AMATH 502 Final Project Details, Winter 2014

 

Description and Requirements

The idea is for you to apply the new techniques and ideas you learn in AMATH 502 to a problem that interests you. This will also give you a chance to more deeply explore the topic(s) that are most important to you.

Most importantly, your project must go beyond the material covered in class. Some sample topics are listed at the bottom of this page.

You should complete this project on your own, but it's okay (encouraged!) to ask others for help if / when you need it.

You will be required to submit a proposal for your project topic (1 page max, singled spaced, 12 pt font) and a write-up of your project (5 pages maximum -- single spaced, 12 pt font -- not including appendices, which are described below) . This write-up should be (loosely) arranged like a scientific paper. This means that you will first describe why the problem you are addressing is important to you (and hopefully others!), and then explain how you solved this problem. You will show the results of your work -- that demonstrate the solution to the problem -- and then discuss the implications of those results for the field. On the main course website, there are a few examples of scientific papers, if you want to see examples of this type of writing.

All projects must involve a technical component. This means that you will need to do calculations and / or numerical simulations. You cannot simply review literature on your topic. Please include the details of any calculations, and / or the computer code(s) used for any simulation(s), as an appendix at the end of the paper that you submit. This materials in this appendix will not count towards the 5 page limit.

Finally, your paper must cite at least 5 scholarly sources (books, scientific papers, etc.). This is meant to encourage you to explore the scholarly literature a little bit, and to get practice at explaining the context of your work. Google scholar is a good place to start, as far as finding papers.

Deadlines

Topic proposals due on Friday, Feb 21 by 3pm.

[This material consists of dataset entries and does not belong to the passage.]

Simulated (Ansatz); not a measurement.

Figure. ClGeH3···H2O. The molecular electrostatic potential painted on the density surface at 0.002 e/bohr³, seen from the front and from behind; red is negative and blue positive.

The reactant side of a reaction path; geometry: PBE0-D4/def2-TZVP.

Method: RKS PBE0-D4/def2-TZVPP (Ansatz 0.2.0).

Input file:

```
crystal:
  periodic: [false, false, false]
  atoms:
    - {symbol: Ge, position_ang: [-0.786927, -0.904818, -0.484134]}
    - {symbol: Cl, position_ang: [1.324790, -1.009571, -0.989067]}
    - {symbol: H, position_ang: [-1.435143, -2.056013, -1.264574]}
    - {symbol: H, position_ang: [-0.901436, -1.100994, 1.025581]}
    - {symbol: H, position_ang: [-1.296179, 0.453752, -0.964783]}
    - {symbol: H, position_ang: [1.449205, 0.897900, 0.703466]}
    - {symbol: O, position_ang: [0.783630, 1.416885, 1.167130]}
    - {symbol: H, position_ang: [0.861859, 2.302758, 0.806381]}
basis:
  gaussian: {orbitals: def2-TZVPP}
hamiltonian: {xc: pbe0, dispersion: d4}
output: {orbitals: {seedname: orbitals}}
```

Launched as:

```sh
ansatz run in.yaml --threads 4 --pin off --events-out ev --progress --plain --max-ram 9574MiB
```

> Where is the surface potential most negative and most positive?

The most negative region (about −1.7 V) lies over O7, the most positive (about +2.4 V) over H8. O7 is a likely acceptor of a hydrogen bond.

Write-ups (5 pages max.) due on Friday, March 14 by 3pm.

Sample Project Topics

Note: these are samples only, in part to give you ideas, and in part to give some idea of the appropriate scope for your project (not too big, not too small, etc.). You are welcome to choose these topics, although you are also welcome to do whatever you'd like: I'm looking forward to seeing all the great things you come up with!

0) We discussed 3 basic types of bifurcations in class, each of which has conditions on the derivatives of f(x,u). Looking in Glendinning for guidance, derive "higher-order" bifurcations. Using the implicit function theorem, prove that, given appropriate derivative conditions (which you will determine), this bifurcation will exist.

1) As we'll soon learn in class, chaotic systems have trajectories that are strongly dependent on initial conditions. This means that, even though they are deterministic, trajectories that are initially seemingly "nearby" quickly end up very far apart in state space. So, if you used clock times (for example) as initial conditions for a dynamical system, and asked what system state those initial conditions resulted in, then two subsequent trajectories would differ greatly from each other. This can be used to make a pseudo-random number generator, which is a (deterministic) computer program that outputs (seemingly) random numbers. These random numbers are used A LOT in scientific computing, among other things. Explore the distribution of outputs from your RNG, and choose your dynamical system (or apply a function to its outputs) so that the system produces uniformly distributed random numbers over the interval [0,1]. How random are your random numbers?

2) In class, to illustrate the properties of two-dimensional dynamical systems, we'll consider the "Romeo and Juliet" problems, in which Romeo's and Juliet's feelings for each other are dynamical functions of time. Depending on how each party responds to the other, their relationship can have extremely rich dynamical properties, including cycles of love / hate, etc. In his paper "Dynamical Models of Love" (Nonlinear Dynamics, Psychology, and Life Sciences, Vol. 8, No. 3, July, 2004 ), Sprott extends these models to non-linear dynamical equations, and to love triangles, to understand better the possible (complicated!) dynamics of inter-personal relationships. In the same spirit, extend these models even further, to better understand how the dynamics of how we respond to one another act to shape our relationships. Obvious possibilities include the love rhombus or pentagon, although I expect that you can come up with much more creative ways to apply our dynamical systems toolkit!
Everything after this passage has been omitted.